Consumer financial education, disclosure, and defaults all dispensed with in my prior posts, shall we move on to “substantive” regulation, dare I even say “usury”? Before we do that, I need to clear up another myth that, like the belief in the efficacy of consumer financial education, is deeply ingrained: the loan shark myth.

Forthcoming in the Washington & Lee Law Review is a historical expose of the relationship – or lack thereof – between credit price regulation in the small loan market and loan sharking. The author, political scientist Robert Mayer, finds that what the popular culture has called loan sharking consists of two different types: violent and nonviolent. Both have been characterized by: (1) high prices, in excess of usury restrictions where such restrictions have applied, and (2) short-term, nonamortizing loans made to people who have a decent likelihood of being able to pay the interest amount due at maturity but a low likelihood of being able to pay off the principal balance, resulting in a steady stream of interest income to the lender as the loans roll over and over. It is this second feature that in the 19th Century first earned even nonviolent loan sharks their “shark” moniker – a single loan, even if it is expensive, looks harmless enough, but stealthily traps the borrower in a cycle of debt.

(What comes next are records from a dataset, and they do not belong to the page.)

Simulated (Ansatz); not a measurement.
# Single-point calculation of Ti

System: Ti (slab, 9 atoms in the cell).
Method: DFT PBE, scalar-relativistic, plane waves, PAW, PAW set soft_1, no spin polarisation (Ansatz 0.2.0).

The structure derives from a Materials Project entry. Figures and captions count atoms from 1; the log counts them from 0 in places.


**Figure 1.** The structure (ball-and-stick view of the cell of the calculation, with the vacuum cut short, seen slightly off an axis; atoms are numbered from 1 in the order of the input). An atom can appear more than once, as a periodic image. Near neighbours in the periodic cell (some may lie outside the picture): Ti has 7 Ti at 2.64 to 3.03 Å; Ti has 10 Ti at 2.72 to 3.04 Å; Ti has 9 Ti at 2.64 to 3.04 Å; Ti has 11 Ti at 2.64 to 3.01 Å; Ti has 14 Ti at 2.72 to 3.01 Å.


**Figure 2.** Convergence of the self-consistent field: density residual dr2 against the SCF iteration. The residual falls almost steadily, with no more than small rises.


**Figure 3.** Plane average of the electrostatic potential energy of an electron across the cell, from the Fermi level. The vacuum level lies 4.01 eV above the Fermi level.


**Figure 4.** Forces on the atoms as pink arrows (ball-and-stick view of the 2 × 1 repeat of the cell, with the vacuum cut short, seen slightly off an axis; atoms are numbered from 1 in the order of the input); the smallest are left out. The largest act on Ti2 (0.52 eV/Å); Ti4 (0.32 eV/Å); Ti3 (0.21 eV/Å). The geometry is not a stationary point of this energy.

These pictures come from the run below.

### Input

To summarize Mayer’s findings, violent loan sharking (meaning that the threat of violence ensures repayment) has been relatively rare and limited to a few big cities with large crime families, and rose and fell with their organized crime operations more generally. The prevalence of violent loan sharking has borne no relationship to state interest rate caps, and largely disappeared before the interest rate deregulation of the late 1970s. Although when violent loan sharking began, some of these loans were made to working laborers, high default rates and servicing costs forced these lenders to shift their clientele to wealthier borrowers who could afford to make larger, regular interest payments on larger loans, such as small businessmen and serious gamblers.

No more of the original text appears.